BA IT outage shows hacking not the only enterprise risk
31 May 2017 | 0
It was a busy holiday weekend, and the British flag carrier was forced to ground all flights out of London’s two main airports, Heathrow and Gatwick, which affected the airline’s operations around the world, with knock-on effects for call centres and online booking sites, making the situation even more frustrating for stranded passengers.
Most operations have now been restored, the airline says, but more than 1,000 flights were cancelled and 75,000 passengers stranded.
But the problems were not due to some evil cyberattack or ransomware assault. Instead, it was just another “global IT system failure,” reportedly British Airways’ sixth such incident in the last year alone.
Power issue blamed
As the chaos continued, British Airways CEO Alex Cruz laid the cause on a relatively short power surge that was so strong it affected the ability of a back-up system to start properly, for several hours, possibly affecting data sychronisation. Cruz declined to say where problem was located, and the BBC reported that Cruz is resisting calls to resign over the incident.
According to The Independent, the airline is still working to figure out the precise causes, but some are blaming a common combination of modern and legacy technologies. According to The Register, British Airways maintains two large data centres near its Heathrow headquarters.
Meanwhile, the GMB union, representing much of British Airways’ IT staff, blamed the problem on the company’s recent outsourcing of many IT functions to Tata Consultancy Services in India. According to The Sun, sources claim the airline’s back-up system “failed to take over when the primary [IT system] failed due to a power cut,” and the problem spiralled out of control because “inexperienced staff in India didn’t know how to kick-start the airline’s back-up system.”
The airline responded, saying, “We would never compromise the integrity and security of our IT systems.” That sounds great except that, one way or another, those systems’ integrity has obviously been compromised. And Cruz, meanwhile, claimed the incident had nothing to do with cost cutting: “They’ve all been local issues around a local data centre, which has been managed and fixed by local resources,” he told Sky News.
Perhaps not, but the incident points to the often-overlooked human factor in disaster recovery systems. It is not enough to the have the equipment in place to deal with outages and other incidents. It is not even enough to develop plans to deal with problems. It is critical to make sure key personnel are knowledgeable and practiced in actually implementing those plans.
That usually means regular failure and back-up testing, with game-day simulations of all the things that can possibly go wrong. To be fair, it is not clear to what degree British Airways has such measures in place, but it seems clear that whatever the airline was doing, it was not enough. And it is not hard to imagine that the complex international nature of the airline’s IT systems and staffing did not help.

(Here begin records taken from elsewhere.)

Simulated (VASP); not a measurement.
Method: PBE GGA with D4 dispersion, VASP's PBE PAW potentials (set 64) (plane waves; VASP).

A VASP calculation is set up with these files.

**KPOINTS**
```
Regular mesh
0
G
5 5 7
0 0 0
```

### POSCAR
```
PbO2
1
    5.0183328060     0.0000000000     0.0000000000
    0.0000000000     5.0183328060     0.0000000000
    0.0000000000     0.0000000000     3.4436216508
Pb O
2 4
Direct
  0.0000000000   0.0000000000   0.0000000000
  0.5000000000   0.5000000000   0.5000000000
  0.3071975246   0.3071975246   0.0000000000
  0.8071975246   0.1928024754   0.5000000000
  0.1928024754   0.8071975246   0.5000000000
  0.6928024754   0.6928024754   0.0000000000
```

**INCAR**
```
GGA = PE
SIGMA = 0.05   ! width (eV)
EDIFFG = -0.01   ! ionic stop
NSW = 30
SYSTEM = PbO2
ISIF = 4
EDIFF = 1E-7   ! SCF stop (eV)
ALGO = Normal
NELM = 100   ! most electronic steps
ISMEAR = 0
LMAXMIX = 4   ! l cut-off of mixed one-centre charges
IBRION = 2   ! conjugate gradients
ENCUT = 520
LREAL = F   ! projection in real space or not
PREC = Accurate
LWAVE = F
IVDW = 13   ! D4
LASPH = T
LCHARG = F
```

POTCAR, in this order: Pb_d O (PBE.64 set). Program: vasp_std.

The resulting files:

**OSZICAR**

Again, according to The Sun, sources close to British Airways are calling the situation “appalling.” With one saying, “No major company should be in a position where 300,000 of its customers were stranded, with little to no information. … It is a shambles. Heads should roll for this.”
Given the magnitude of the problems, and an estimated £100 million (€115 million) compensation bill, it is quite likely IT leaders could lose their jobs over the weekend’s events. And if that is not enough to spur an immediate and careful review of company disaster recovery plans and procedures around the world, it would be hard to know what is.